Securities Subject to Amended Plan
The Amended Plan covers a maximum of 650,000 authorized
shares of common stock, subject to adjustment in the event
of changes in the outstanding common stock by reason of
stock dividends, stock splits, stock distributions,
recapitalizations or the like. Upon the termination or
expiration of an unexercised option, in whole or in part,
the number of shares subject to the unexercised option will
become available again for allocation under the Amended
Plan.
The market value (bid price) of the Company's common stock
as of September 4, 1997 was $18.00 per share.
Description of Options
The per share exercise price of any option may be greater
than or less than the market value of the stock on the date
the option is granted.
Each option granted shall become exercisable at such time,
or in installments at such times, as may be provided
therein. To the extent that any installment of an option
has become exercisable it may be exercised thereafter, in
whole at any time or from time to time in part, until the
option or that installment terminates.
An option shall be exercisable by written notice of
exercise, in the form prescribed by the Board, delivered to
the Company, in such manner as the Board may designate. The
notice shall specify the number of shares for which the
option is being exercised (which number, if less than all of
the shares then subject to exercise, shall not be less than
such number as the Board may designate) and shall be
accompanied by payment in full of the purchase price of such
shares.
Upon any exercise of an option, the Company may, in the
discretion of the Board, offer to lend to the person
exercising the option all or any part of the purchase price
of the shares to be purchased upon exercise of the option,
the loan to be on such terms (including the rate of
interest, the repayment schedule and the security, if any)

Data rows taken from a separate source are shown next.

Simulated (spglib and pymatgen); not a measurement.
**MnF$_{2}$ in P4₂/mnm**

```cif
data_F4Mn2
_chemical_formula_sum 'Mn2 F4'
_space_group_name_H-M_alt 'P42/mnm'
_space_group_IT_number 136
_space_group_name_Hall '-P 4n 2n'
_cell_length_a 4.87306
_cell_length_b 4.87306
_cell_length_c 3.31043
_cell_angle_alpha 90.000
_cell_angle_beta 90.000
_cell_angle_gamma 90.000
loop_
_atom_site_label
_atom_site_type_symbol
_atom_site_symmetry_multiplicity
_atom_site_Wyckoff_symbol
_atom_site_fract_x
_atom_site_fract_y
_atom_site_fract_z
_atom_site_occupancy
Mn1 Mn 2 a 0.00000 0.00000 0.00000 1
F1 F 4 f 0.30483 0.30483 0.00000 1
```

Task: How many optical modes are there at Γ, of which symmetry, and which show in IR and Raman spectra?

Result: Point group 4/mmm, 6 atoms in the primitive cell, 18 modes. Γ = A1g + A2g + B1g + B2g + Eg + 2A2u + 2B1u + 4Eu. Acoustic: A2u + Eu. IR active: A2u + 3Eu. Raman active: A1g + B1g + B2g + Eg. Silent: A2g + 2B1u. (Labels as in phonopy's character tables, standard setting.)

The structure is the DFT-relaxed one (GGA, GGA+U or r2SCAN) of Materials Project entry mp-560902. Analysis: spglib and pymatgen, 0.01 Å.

as the Board may determine.
Upon any exercise of an option, the Company may, in the
discretion of the Board, permit the person exercising the
option to make all or any portion of such payment in kind by
the delivery of shares of the Company's common stock having
a fair market value, on the date of delivery, equal to the
portion of the option price so paid.
Each option, to the extent it has not theretofore been
exercised, shall terminate upon the termination of the
optionee's employment for any reason, except that if the
optionee's employment ceases by reason of his death, his
option may be exercised (by the person or persons to whom
his rights under the option pass by his will or by the laws
of descent and distribution) at any time within 90 days
after his death for the lesser of (i) that number of shares
which the optionee was entitled to purchase at the time of
his death or (ii) that number of shares for which the option
would have been exercisable on the date of exercise had the
optionee's employment not been terminated.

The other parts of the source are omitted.